Analysis Services in High Data Volume Business scenarios
Overview of Parallel Processing in Analysis Services 2005
Analysis Services 2005 embraces the XMLA standards and an enhanced object model which supports parallel processing without use of external utilities. The basic drawback of DSO based objects in AS 2000 rendered it unavailable for parallel processing using Analysis Services GUI. The DSO objects had to be invoked in a defined manner to simulate parallelism. Usage of finer grained control on the processing options provides increased flexibility in AS 2005 to perform processes in parallel using XMLA scripts, GUI based processing or SSIS based processing.
Parallel Processing – In Detail
When an execution request is submitted to AS 2005, an execution plan is generated that provides the blueprint for processing the given task. The execution plan is prepared based on dependencies existing between the objects to be processed.
The following parameters provide opportunities for configuring the parallel capabilities of AS 2005. These are:
- CoordinatorExecutionMode: This is a server-wide configuration value (specified in the msmdsrv.ini file) that specifies the maximum number of concurrent jobs in a single processing request. The server administrator can use this to throttle parallelism. The default is zero, i.e., unlimited parallelism.
- MaxParallel: This is an attribute in the <Parallel> command. It specifies the maximum number of concurrent jobs in the request. It does not override CoordinatorExecutionMode. It can only further throttle the parallelism.
- CPUs: Depending on the number of CPUs, the Analysis server can artificially throttle the parallelism to avoid unnecessary context switching.
- Memory Quotas: Every job requests a memory quota that is the minimum and maximum amount of memory it needs. If the memory management system cannot grant it the minimum requested memory, then it blocks the job until the memory is available.
The first half of the paper discussed the business problem and the implications on the relational database and cube design. The business requirements were explained and the implications of these requirements on the design were also illustrated. The second half of the paper spoke of the problems faced with sequential processing of partitions in the large volume cubes and how the processing times were brought down by 25-28% by the use of Parallel Processing Utility. The final part of the paper spoke of parallel processing in Analysis Services 2005. The expected benefits from PPU in Analysis Services can be matched by parallel processing in Analysis Services 2005 and there is much better control on the process at server side level unlike in PPU with Analysis Services 2000. Some general observations about optimum cube processing performance in large data warehouse/ data mart implementations
- In large data mart/ data warehouse to reduce processing time it is recommend to use a multiprocessor server. Multiprocessor servers enable cubes to be processed in parallel and thereby reduce the time needed to process the cubes.
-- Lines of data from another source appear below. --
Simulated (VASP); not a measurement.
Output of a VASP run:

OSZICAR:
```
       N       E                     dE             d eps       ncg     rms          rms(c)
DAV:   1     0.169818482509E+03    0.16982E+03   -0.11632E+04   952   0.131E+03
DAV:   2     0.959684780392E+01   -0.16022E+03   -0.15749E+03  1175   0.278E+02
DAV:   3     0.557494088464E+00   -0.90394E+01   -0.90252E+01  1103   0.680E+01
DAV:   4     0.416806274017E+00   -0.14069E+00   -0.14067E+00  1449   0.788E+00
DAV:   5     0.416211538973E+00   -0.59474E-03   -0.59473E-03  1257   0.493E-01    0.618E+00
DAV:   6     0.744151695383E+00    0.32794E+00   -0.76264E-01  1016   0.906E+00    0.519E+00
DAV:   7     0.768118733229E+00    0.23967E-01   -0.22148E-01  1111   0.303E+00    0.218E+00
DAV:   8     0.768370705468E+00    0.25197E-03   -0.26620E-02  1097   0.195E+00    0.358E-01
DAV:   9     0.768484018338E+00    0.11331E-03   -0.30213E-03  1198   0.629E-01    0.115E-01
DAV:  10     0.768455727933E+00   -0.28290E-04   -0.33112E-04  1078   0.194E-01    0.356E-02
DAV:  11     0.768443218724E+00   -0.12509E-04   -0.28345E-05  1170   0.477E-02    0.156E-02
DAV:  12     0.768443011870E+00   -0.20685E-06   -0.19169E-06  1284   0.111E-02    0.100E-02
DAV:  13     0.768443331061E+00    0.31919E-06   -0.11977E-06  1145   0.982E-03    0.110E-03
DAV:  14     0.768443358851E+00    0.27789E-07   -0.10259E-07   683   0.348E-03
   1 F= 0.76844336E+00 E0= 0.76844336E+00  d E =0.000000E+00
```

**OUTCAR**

- Use of Parallel Processing Utility to parallelize processing of cubes, partitions and dimensions as applicable. This will utilize the existing hardware and reduce the processing time as compared to sequential processing.
- It is however important to understand that just increasing the number of processors will not increase the performance linearly. It is important to understand that during parallel processing memory also plays a significant role. For instance if the Process Buffer Size is set to 600 MB and 3 partitions are to be processed in parallel the RAM in the server needs to be 1800 MB (600 * 3).
- It is recommended that large data mart implementation use 64 bit SQL Server. The benefits are manifold – the memory allocation for Analysis Services can be increased beyond 3 GB. In addition with 64 bit SQL Server the benefits are pronounced where large cubes need to be processed ion short time windows. The 64 bit Analysis Services would have more memory and hence while processing partitions the use of temporary files is minimized thereby reducing the processing times. Temporary file usage can be monitored by looking at the performance counters Temp files bytes written/sec and Temp file rows written /sec under the Analysis Services: Proc Aggs object.
- It is recommended that the aggregation levels do not exceed 20% for large data volume implementations. The increase in aggregation percentage implies that the storage needs for the cubes would go up and also the processing time.
- It is recommended that MOLAP storage mode is used for optimum cube processing and query performance. However for large dimension scenarios ROLAP is the more optimal mode of storage.
- Migrating to SQL Server 2005 ensures that parallel processing of cubes is in built in Analysis Services and there is no need to process cubes in parallel using external utilities like the Parallel Processing Utility.